Updated: May 10, 2021
Some games are not meant to be played with keyboard and mouse. Car simulators, for one. The main reason is, you can't realistically portray the steering feedback or the pedal action with a binary on/off input, which is what happens when you use the keyboard. Your best choice is a steering wheel. But what if you simply don't have the hardware?
Recently, I encountered the problem of heavy car response and constant wheel locks in BeamNG.drive, a super-fun soft physics car simulator, making my attempts at reasonable driving to fail quickly and miserably. Now, I do have a G27, but I wasn't in the mood of setting up, so I thought, is there a way to actually make the keyboard usable? The answer is, yes, kind of.
BeamNG.drive be a nerdy game, so it may (not) come to you as a surprise that configuring the driving control also takes a bit of non-linear mental action. So let's start with the keyboard steering, and then we will also quickly cover the mouse steering.
Let's assume that you have A/Left and D/Right assigned as your steering controls. By default, this will results in laggy, almost non-responsive behavior even at mild speeds. You technically end up with a full wheel lock within milliseconds, which simply isn't realistic.
What you want to do is dampen the steering response - proportionally to speed - the concept first introduced in Citroen SM, and since made the standard in all modern cars. You want less steering response as your speed builds up. To that end, click on A or D buttons in the control interface. This will open a sub-menu, where you can assign a filter. By default, the game use Automatic. Click the drop-down and change to Direct. Apply.
Then, click on the Filters tab next to Bindings, and you'll see four different filters listed. Checkbox Direct to make it active, and then create the necessary response curve. There is no one universal setting here. It will differ from car to car and driving mode to driving mode, e.g.: high-speed road versus load-speed offroad and such. But I did find for most conditions, a linear drop in response from 15-250 km/h gives good results.
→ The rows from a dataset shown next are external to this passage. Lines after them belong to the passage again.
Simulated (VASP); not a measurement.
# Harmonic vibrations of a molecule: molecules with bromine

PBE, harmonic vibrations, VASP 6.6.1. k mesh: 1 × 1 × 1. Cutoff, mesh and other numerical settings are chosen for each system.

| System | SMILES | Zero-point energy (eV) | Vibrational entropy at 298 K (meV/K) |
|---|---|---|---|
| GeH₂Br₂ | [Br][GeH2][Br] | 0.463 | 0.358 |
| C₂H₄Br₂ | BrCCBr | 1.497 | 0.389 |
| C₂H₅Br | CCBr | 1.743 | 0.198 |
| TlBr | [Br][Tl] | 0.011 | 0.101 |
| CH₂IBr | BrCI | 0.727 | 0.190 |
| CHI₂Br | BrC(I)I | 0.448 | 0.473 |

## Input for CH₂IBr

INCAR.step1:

Now, you can do the same for the throttle and brake. They also respond binary-like, and that's not something you want. You can also apply the same filter logic. I must admit I do not know how the application of "steering" filters applies, but I assume it affects the assigned keys in the same way. What I do know is that it works, and helps prevent wheel spin and wheel lock when accelerating and decelerating, respectively.
Realistically, you'd want MORE braking power at speed, so you can reduce your speed efficiently, but because of the binary nature of the keys, the filter reduces the application of both throttle and brake. Anyway, there's definitely an element of trial and error, but the important thing is, you get immediate results.
Another option to consider - mouse driving. This leaves you have some of that analogue feel when steering, but again, you probably want a filter to get the best results. On top of that, you can also adjust the linearity curve of the mouse. I found values > 1 to offer a more refined control. Not ideal, but better than the totally undrivable defaults. Now, the big problem is that you can't really use mouse buttons for throttle and brake, RMB in particular, so you end up driving in two planes, one hand on the mouse, one on the keyboard, which can feel a bit odd, but again, worth trying.
There we go. BeamNG.drive is a brilliant game, so it would be shame to miss on its lovely destructive magic just because you don't have dedicated hardware to steer and pedal. The use of filters can definitely help improve the key response and reduce the violent on/off default behavior.
You should experiment with different filters and speed curves, as well as try to sort out the mouse steering, with different lock angles, lock types and the linearity values. In fact, you might want to look up real online reference for proper sports cars to see if you can use those. Anyway, off I go to do some more silly driving and destroy stuff, 'cause that's what relaxes the brain after a long day of IT buzzwords. Take care.